Mod 6

Question 1

What is a common way to evaluate the balance of a Binary Search Tree?

Answer 1

A common way we can evaluate the balance of a BST is by height. A BST is height-balanced if, at every node in the tree, the heights of the node’s left and right subtrees differ by at most 1.

Question 2

What metric can we use to determine if the subtree rooted at a node is height-balanced?

Answer 2

A BST node’s balance factor. he balance factor of a node N is the difference in height between N’s right subtree and its left subtree:

balanceFactor(N) = height(N.right) - height(N.left)

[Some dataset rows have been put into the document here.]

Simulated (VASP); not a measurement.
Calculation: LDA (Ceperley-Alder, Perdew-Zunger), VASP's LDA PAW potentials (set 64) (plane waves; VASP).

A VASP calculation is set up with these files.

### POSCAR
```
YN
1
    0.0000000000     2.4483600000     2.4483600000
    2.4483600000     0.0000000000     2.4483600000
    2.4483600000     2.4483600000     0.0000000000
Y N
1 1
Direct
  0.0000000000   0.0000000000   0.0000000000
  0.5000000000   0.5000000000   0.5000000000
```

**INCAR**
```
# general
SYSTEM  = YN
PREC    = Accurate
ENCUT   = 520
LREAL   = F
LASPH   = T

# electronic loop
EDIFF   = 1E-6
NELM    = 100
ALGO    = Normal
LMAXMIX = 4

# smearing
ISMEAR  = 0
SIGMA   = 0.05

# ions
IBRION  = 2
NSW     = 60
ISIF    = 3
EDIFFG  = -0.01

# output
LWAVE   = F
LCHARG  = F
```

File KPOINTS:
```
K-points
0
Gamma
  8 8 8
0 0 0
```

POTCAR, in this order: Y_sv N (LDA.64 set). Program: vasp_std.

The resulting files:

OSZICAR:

By convention, the height of a NULL node (i.e., an empty subtree) is −1.

Question 3

Explain what left-heavy and right-heavy nodes in a BST are.

Answer 3

If a node has a negative balance factor (i.e., balanceFactor(N) < 0), we call it left-heavy, since a negative balance factor implies that the node’s left subtree has a greater height than its right subtree.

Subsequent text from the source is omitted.